Tax News You Can Use | For Professional Advisors
Jane G. Ditelberg
Director of Tax Planning, The Northern Trust Institute
On March 1, 2024, a Federal District Court in Alabama held that the Corporate Transparency Act’s beneficial owner identification disclosure provision was unconstitutional in National Small Business United et al v. Yellen et al.1 Here are some important points from the opinion:
- The court’s conclusion that the statute was unconstitutional was based on the argument that the process of incorporating businesses is reserved to the states and that adding this registration requirement when an entity was formed under state rules was not a power granted by the federal government. Additionally, the power to impose this requirement was not necessary to implement the federal government’s powers over foreign policy, tax or interstate commerce.
- The court held that while the specific rule at issue in this case was unconstitutional, the government easily could have adopted a rule that would pass constitutional muster and provide it with similar information.

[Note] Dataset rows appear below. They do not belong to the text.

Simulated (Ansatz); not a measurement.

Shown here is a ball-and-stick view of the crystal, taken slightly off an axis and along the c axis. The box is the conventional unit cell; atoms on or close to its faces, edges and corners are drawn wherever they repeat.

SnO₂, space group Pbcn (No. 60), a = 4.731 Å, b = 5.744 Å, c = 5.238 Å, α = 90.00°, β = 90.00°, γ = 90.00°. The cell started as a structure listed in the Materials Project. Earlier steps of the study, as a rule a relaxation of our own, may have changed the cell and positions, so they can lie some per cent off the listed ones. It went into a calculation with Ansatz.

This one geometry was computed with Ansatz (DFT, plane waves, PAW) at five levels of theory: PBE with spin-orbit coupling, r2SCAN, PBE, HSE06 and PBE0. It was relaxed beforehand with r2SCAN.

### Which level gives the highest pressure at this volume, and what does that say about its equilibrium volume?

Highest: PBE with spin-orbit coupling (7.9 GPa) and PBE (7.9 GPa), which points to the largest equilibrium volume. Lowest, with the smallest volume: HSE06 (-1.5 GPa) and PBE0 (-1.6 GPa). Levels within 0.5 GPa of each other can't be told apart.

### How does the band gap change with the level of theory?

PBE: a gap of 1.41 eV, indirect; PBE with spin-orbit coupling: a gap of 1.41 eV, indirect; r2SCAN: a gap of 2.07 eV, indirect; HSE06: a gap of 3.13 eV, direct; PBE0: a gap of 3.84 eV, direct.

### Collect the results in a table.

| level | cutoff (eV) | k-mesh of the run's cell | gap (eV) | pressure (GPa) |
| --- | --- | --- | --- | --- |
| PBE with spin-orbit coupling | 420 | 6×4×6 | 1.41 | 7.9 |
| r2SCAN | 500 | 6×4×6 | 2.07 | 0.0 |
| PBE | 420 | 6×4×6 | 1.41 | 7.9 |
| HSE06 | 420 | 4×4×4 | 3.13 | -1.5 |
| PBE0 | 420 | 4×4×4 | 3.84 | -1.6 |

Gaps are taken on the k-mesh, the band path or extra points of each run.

- The court held that the requirement could not be enforced against the specific plaintiffs in the case. It did not hold that it could not be enforced against anyone else.
- The Financial Crimes Enforcement Network (FinCen), a branch of the U.S. Department of Treasury charged with enforcing the CTA, posted a notice on its website that in light of the case, it would not seek to enforce the rule against the specific individual plaintiff or existing members of the trade association plaintiff, but that all other parties are still required to file as provided in the statute.
- This is not the last word. The government is appealing the decision to the U.S. District Court of Appeals for the 11th Circuit. In addition, other similar suits may be brought by others in different jurisdictions. In the event there are contradictory rulings by different federal courts, the United States Supreme Court could ultimately decide the case.
- For entitles formed before January 1, 2024, the requirement is to register by the end of the year. Those who fall in this category may wish to defer registration until later in the year to see if there are any further developments.
- For entities formed in 2025, the deadline is 90 days after formation. To avoid penalties, entities should comply with the statute as enacted if they do not plan to seek their own judicial determination.